I know the profit margins are thinner on economy cars, but I don't understand why some company hasn't started making a dirt simple, small and cheap EV yet. It would sell like hotcakes.

I hope Aptera can change that, but they're still potentially vaporware.

[–] [email protected] 4 points 11 months ago

There are many relatively cheap EVs sold around the world like the MG4 , BYD dolphin that cost around USD $35000 that come with 5 star Euro NCAP crash ratings so they are not some glorified golf cart with doors.

https://www.euroncap.com/en/results/mg/4+electric/48646

https://www.euroncap.com/en/results/byd/dolphin/50011

Or a Citroën ë-C3 if you assume only Chinese cars can be that cheap.

https://www.motor1.com/news/691778/2024-citroen-e-c3-debut-europe/

You can't find them in the US because Chinese cars come with a 27.5% import tariff.

The US car market in my opinion will probably resemble their smartphone market in a few years time with Tesla (Apple) and a few korean cars (Samsung). While the rest of the manufacturers will go the way of Nokia & Blackberry.
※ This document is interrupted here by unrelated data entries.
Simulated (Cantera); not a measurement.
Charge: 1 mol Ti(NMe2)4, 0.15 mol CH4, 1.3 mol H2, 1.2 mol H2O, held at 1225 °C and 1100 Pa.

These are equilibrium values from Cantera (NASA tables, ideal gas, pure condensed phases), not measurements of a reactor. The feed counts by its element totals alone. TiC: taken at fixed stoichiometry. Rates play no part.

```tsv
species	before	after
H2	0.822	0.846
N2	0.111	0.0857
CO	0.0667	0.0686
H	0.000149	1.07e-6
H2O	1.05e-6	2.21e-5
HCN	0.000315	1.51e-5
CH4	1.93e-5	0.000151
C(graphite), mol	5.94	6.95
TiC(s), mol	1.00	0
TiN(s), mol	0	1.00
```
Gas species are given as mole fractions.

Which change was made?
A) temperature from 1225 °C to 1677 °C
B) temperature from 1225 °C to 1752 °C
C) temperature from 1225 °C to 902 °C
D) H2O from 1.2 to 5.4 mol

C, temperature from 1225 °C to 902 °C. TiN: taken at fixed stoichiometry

[–] [email protected] 4 points 11 months ago* (last edited 11 months ago)

Because no one has figured it out yet at scale.

Getting the car to the fabled 25k USD before incentives just isn't profitable yet, the batteries are too expensive.

GMs bolt, which is the cheapest out there, isn't profitable. They're selling it for the ZEV credits they get. They'd go bankrupt if they tried to sell a million of them a year as is.

We would need a range restricted commuter car to get to those prices right now, but those just don't sell well at scale either.

And now with interest rates so high it's even more difficult, because even that 25k car is substantially less affordable.